Last Tuesday (16 March) Camden Council lit its offices orange – in remembrance, love and solidarity with Sarah Everard and all women who have lost their lives to gender-based violence in the last year. Orange is the colour of the United Nations campaign on ending violence against women and the building will remain lit every evening this week.
“The murder of Sarah Everard has shocked and shaken us all – and brought to the surface powerful feelings of anger, disgust and real vulnerability. For many women, it is a symbol of how violence, intimidation and discrimination against women continues to go unchecked and unaddressed by our society.
We have always passionately believed Camden should be a place where women feel safe and can live, work and socialise – day or night – without fear of being harassed or attacked. Yet the evidence shows that the lived reality for women is very different – 80% of women in the UK have reported they have been sexually harassed in public. We also know that the experience of harassment, abuse and violence is disproportionate and that there are increased barriers to safety and justice for Black, Asian and other ethnic women, for transgender women, lesbian and bisexual women and for women with disabilities.
In Camden we have a duty, as a council, as citizens, to do whatever we can to end this and to create a much fairer and safer society for women.
Ultimately this is about changing male behaviours and we want to raise a generation of citizens who understand and respect women’s rights. That’s why, over the past few years we’ve been working closely with our schools to ensure there is a huge emphasis on healthy relationships, inappropriate behaviour, and consent through the relationships and sex education curriculum.
We also commission the Camden and Islington sexual health network of services to support secondary schools to provide workshops for students, 1:1 and group sessions around developing respectful and healthy relationships among young people. Over the last two years Camden has also funded ‘Beat It’, a play and workshops for secondary schools delivered by Diverse Voices that focuses on identifying sexually harmful behaviour, consent and forming healthy relationships.
In 2019, we established the women’s forum to give a voice to all women and girls who make Camden the special place it is, and to ensure they can live freely and safely without prejudice or discrimination. However, we know there is always more to be done and we will continue to build on this vital work to ensure long-term changes continue to be made.
The Council also has a critical role in supporting victims and those at risk of domestic abuse and we as a community have a shared responsibility to tackle harmful and pervasive gender stereotypes, to tackle misogyny and to stop the violence and abuse that means public and private space is still not safe for so many women and girls.

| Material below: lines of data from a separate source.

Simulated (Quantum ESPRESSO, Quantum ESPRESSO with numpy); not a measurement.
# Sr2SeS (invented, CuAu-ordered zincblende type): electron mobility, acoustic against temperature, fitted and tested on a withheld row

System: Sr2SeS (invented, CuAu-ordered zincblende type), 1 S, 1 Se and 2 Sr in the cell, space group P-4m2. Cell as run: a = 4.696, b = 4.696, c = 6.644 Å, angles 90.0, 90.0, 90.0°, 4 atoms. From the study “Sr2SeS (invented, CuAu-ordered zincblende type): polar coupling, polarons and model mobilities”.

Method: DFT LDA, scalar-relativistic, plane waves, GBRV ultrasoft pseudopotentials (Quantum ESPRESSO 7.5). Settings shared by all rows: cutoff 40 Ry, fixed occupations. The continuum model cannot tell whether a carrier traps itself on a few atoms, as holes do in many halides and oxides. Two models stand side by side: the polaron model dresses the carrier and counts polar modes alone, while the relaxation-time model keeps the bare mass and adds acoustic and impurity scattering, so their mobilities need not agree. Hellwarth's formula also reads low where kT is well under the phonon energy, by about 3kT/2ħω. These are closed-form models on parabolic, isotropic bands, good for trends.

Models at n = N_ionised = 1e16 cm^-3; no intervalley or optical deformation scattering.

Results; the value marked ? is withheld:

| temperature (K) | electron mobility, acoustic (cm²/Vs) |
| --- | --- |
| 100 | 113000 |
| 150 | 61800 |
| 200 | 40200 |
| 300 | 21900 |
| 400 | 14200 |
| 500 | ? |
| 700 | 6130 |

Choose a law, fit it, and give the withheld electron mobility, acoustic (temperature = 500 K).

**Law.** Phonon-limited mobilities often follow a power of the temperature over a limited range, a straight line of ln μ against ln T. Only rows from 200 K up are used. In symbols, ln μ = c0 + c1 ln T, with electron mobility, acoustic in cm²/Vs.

There is also a huge need to accompany this focus on education with progressive legislation and stronger measures and enforcement to keep women safe. We continue to work closely with the police to identify and hold perpetrators to account, be it on domestic and sexual violence, or harassment and assault. While it is not a solution in itself, over the last two years, we’ve improved CCTV and lighting across the borough, to improve the street environment.
No woman should feel unsafe in our borough and we can all play our part to call out, challenge and change ourselves, our friends, families and communities, to make Camden a safe place for all women and girls.“
Cllr Georgia Gould, Leader of the Council and Camden Labour Group.